It’s an expense all airplane owners have to pay, many grudgingly. Just why do we need insurance anyway?
“Aviation is terribly unforgiving of any carelessness or neglect,” says Greg Sterling, general manager of the Aircraft Owners and Pilots Association Insurance Agency Inc.
Well then, why is it so expensive? “In the global insurance business, aviation is a tiny subset,” he says, noting only about 165,000 planes are covered. “A large loss can skew those numbers.”
Other factors skewing those numbers include:
- A 25% rise in hull claim costs since 1997;
- Tort costs that have quadrupled since 1980, to more than $200.8 billion in 2002;
- A drop in the number of companies willing to write aviation insurance;
- The rising cost of repairing aircraft;
- The aging GA fleet, which means that if parts can’t be found, a partial loss becomes a total loss; and
- The rising value of aircraft.
“From 1995 to 2000, the value of a 1972 C172 rose 20%,” he explains. “Nearly all GA aircraft are more valuable today than they were five years ago.”
So what can you do to keep your insurance costs down?
1. Use a broker who specializes in aviation. “One size does not fit all,” Sterling warns. “Find somebody who will be an advocate for you.” A specialist can find just the right insurance company for your situation, hopefully at a better price than you could find on your own.

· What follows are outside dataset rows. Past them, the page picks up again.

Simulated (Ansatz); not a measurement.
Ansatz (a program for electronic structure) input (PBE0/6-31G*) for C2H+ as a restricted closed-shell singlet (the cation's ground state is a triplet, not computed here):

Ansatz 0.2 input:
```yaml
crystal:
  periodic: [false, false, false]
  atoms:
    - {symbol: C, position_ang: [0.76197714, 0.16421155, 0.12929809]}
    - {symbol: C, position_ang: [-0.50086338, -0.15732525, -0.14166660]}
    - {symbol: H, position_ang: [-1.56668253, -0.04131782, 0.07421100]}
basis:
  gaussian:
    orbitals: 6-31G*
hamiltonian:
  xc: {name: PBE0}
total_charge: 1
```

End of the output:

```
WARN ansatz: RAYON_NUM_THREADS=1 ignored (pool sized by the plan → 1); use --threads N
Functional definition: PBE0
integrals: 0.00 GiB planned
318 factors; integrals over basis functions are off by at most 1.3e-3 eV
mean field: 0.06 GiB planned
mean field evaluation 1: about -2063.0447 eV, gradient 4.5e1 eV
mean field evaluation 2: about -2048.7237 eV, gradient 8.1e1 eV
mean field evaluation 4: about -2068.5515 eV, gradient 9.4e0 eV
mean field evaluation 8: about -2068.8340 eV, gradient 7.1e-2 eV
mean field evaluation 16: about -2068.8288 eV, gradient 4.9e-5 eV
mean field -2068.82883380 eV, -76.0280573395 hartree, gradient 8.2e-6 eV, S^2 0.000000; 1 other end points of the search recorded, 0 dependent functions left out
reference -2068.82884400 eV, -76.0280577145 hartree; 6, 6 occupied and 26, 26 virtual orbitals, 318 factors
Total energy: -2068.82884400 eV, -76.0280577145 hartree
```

2. Understand your coverage. “Pilots research their aircraft, their engine shop and their avionics upgrades,” he says. “I know insurance is not as much fun as a Garmin 430, but it’s important to understand it.” Hull coverage usually accounts for 65% to 75% of your premium. This covers physical damage. It’s important to not be over- or underinsured. Review the insured value of your aircraft against the current market value every year. “Remember to adjust for improvements,” he says. When it comes to liability coverage, buy as much as you can reasonably afford. Understand what sub-limits are and the differences between “per person” and “per passenger” limits. Beware of provisions such as “family sub-limits” that can reduce coverage. Consider what is known as “smooth” or unrestricted limits.
3. Pick the right deductible. “Don’t be penny wise and pound foolish,” Sterling says.
4. Read your insurance policy. Pay particular attention to pilot requirements, approved use, policy territory and exclusions.
5. Know how your aircraft affects your insurance. The type of airplane you own, its condition and how you care for it can make a difference in your premium. Older or unique planes will cost more to insure. Put your plane in a hangar and save some money. Keep your airplane in good condition and document it. When it comes time to renew your policy, show your broker photos of the condition of the plane and its equipment.
6. Be aware of how your qualifications as a pilot affect coverage. Stay current, fly regularly and keep your logbook updated. When calculating premiums, companies look at more than total time. Also important is time in type, make and model and the currency of your time. Train beyond the FAR requirements. Get an instrument rating. Attend Wings programs.
7. Have a plan before you move up to your next plane. “Talk to your insurance broker before you go shopping,” Sterling advises. He tells the tale of a pilot who called at 3:30 p.m. on a Friday with the exciting news that he had just bought a Bonanza. When Sterling looked up his record, he found out that the pilot had just 150 hours, none in a Bonanza. “It was the pin that burst the bubble,” he says. “I had to derail the dream.” An insurance broker can work with a pilot to develop a transition plan, detailing what training will occur before the pilot is free to fly the plane by himself. Insurance companies like to hear pilots say “here’s what I’ll do” vs. “what will it take?” That shows a commitment to safety. (By the way, the pilot did get the Bonanza, but he had to put together an extensive training program, as well as accept a “very large deductible,” Sterling reports.)
8. Learn from the mistakes of others. “You will not live long enough to make them all yourself,” he says.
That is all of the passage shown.